DALLAS (CBSDFW.COM) — Dallas city council member Dwaine Caraway wants to know more about the Columbia Packing Company, the Oak Cliff company accused of dumping pig blood into the Trinity River.

The plant is in Caraway’s district.  So Tuesday was not a typical day in the office for Caraway.

“It’s our responsibility to know what’s going on,” he said, with binoculars in hand.

Caraway headed into brush nearby the plant, trying to get as close as he could to the Columbia Packing Company without trespassing.

“They wouldn’t let us onto the property, so we have to stay on our property and try and take a look.”

The city accuses the meat packing plant of 18 code violations, including dumping blood and other contaminants into the wastewater system.

City, state and federal investigators first became alarmed in November after a concerned citizen taking photos of the Trinity River and saw what appeared to be blood and alerted authorities.

According to Columbia’s website, the family-run business slaughters pigs and packages meat on-site.

Caraway requested a tour of the plant but, says that request has gone unanswered.

So he led a small delegation – including representatives from the city’s waste management office and the city attorney’s office — near the plant Tuesday morning with one goal in mind.

“You have to come for yourself and see what’s going on you can’t do a review just by paper work alone,” explained Caraway

After executing a search warrant earlier this month, investigators found a pipe not connected to any waste water system.

And Tuesday – after reviewing city maps — the group says it found that point, where the discharge leaked from the facility into the creek.

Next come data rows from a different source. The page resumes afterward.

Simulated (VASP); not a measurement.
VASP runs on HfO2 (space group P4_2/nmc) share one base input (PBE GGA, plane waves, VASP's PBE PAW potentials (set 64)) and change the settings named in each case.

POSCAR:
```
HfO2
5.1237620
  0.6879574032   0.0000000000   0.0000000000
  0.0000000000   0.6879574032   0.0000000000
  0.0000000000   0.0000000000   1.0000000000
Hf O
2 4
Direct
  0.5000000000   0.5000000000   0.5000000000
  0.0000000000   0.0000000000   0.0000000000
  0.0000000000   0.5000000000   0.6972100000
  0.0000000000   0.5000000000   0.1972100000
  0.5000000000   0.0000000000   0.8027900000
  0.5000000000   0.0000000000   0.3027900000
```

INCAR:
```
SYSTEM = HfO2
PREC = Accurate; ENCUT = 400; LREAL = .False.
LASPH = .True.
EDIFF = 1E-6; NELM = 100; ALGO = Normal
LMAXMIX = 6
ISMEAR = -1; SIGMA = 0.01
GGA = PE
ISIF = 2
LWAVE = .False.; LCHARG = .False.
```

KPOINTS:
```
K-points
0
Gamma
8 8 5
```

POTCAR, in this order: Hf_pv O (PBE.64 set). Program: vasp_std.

One of the members from the wastewater management team explained to the group where they were along the muddy embankment,  “If you look straight this way you see kind of a green post that’s flagging where the sanitary sewer is, so it’s in or near the same location.”

The plant has said the draining of the contaminants was an accident caused by backed up sewer lines operated by the city. All of which is under investigation.

“Whoever is at fault they need to be dealt with properly,” said the councilman.

Company officials had no comment about Tuesday’s visit.